Carter, who joined the department in January, has been the Toledo Police Department’s sole officer since the City of Toledo terminated its contract with former police chief Duane Garvais Lawrence without cause on July 2.

In an email to a Chronicle reporter sent on July 11, Garvais Lawrence detailed recent conflicts between himself and Toledo Mayor Cherie DeVore, some of which included Carter and Toledo City Clerk Rachel Beaver-Campbell, that he believes led to the City of Toledo terminating his contract.

Garvais Lawrence began as chief of the Toledo Police Department in October 2022. When he started in the role, the Toledo Police Department had been inoperable since Aug. 1, 2022, following the departure of former Police Chief Sam Patrick and the Toledo City Council’s decision to deny a proposed contract with the Napavine Police Department.

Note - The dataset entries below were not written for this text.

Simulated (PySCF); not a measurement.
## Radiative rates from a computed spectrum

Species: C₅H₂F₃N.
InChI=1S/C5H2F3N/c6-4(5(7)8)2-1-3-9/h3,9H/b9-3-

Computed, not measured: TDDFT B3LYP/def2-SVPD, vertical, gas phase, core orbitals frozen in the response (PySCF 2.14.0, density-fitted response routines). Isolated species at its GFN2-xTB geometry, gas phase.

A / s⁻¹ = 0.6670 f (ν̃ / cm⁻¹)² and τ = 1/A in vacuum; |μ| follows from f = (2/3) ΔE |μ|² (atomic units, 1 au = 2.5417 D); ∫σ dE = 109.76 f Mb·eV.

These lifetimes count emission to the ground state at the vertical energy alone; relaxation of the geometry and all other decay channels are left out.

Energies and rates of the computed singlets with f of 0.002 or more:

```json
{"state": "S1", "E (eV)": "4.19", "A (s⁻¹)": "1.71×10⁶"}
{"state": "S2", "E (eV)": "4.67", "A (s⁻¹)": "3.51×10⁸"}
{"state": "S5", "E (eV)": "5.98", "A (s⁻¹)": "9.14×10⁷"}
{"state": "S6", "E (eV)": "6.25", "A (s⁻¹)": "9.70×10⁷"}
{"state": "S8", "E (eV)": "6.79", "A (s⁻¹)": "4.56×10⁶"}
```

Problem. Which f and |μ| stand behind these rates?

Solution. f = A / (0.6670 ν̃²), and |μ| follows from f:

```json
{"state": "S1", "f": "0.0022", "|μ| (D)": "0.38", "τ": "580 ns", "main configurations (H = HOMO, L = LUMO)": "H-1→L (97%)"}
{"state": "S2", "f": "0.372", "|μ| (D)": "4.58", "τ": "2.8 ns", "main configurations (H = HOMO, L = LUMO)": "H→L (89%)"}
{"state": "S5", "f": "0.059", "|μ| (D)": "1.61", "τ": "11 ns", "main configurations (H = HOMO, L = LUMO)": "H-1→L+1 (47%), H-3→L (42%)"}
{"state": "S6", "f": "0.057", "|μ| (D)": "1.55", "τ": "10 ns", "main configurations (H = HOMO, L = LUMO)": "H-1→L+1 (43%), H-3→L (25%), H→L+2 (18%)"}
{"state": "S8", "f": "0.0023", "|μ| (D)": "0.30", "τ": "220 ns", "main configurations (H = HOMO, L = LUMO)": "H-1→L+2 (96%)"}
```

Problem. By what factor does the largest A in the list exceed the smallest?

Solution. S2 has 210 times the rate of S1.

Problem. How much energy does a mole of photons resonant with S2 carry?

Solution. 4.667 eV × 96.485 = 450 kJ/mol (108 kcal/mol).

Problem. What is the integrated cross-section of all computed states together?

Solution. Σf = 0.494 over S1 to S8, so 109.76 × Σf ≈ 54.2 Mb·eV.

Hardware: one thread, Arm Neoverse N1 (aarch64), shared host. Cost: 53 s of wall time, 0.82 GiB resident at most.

The City of Toledo ultimately contracted the Winlock Police Department to provide temporary law enforcement in the Toledo area before Garvais-Lawrence began as chief in October 2022.

Regular patrols were the primary difference between the proposed Napavine Police Department contract and the contract with the Winlock Police Department, Toledo City Council Member Eric Hayes said Sept. 3.

“Basically, you’re telling us that you’re covering us like you cover yourselves,” Hayes said of the Winlock Police Department.

Though the current contract is only for four months, the annual rate for police services through Winlock is $216,000 per year. The City of Toledo estimates it will spend a rough total of $235,000 for the Toledo Police Department this year, according to Beaver-Campbell.

“We currently are staffed at four. We were covering Toledo before, about two years ago, it was just three of us,” Winlock Police Chief Stephen Valentine said at the Sept. 3 Toledo City Council meeting.

When asked if the department had enough staff to adequately serve Toledo in addition to its existing coverage area, Valentine said he felt the department was stretched thin covering both areas with three officers in 2022, but said, “Now that we’re at four, I think that’s a healthy number where we can patrol both areas now.”



The City of Toledo and the Winlock Police Department will revisit their contract once it expires in four months and decide then if they want a longer contract.

“At the end of the four months, if you guys are like ‘get out of here,’ there won’t be any hard feelings from us,” Valentine told the Toledo City Council on Sept. 3.

While the general consensus between Toledo city staff, council members and community members present at the Sept. 3 meeting was that the Winlock contact was the city’s best option right now, there was some frustration over the city’s inability to maintain its own police department.

“We had meetings, and the citizens were clear that they want an in-city police force,” Toledo City Council Member Jaime Scalaise said.

“I don’t know how we do it, because we have two decades worth of the city as a whole not keeping up with inflation, and … one of the key reasons we lost our staff is they all went for increasing pay,” Hayes replied.

Attempts to recruit more officers have been unsuccessful, with the most-recent hiring push only garnering two applicants, Carter said.

In response to public comment from a community member who asserted that the city didn’t adequately pay its police officers, Scalaise said, “No we don’t pay our police officers enough, but we also don’t raise our taxes because everybody complains about paying taxes … We’re doing the best we can with what we have.”

“The entire staff was paid very low,” Hayes said. “And that’s what happens when you spend a couple decades not trying to (increase revenue), and we right now are stuck in that position. We can’t go back two decades and say ‘let’s do this right.’”

The city is considering possible options for increasing revenue, but no definite plans are in place.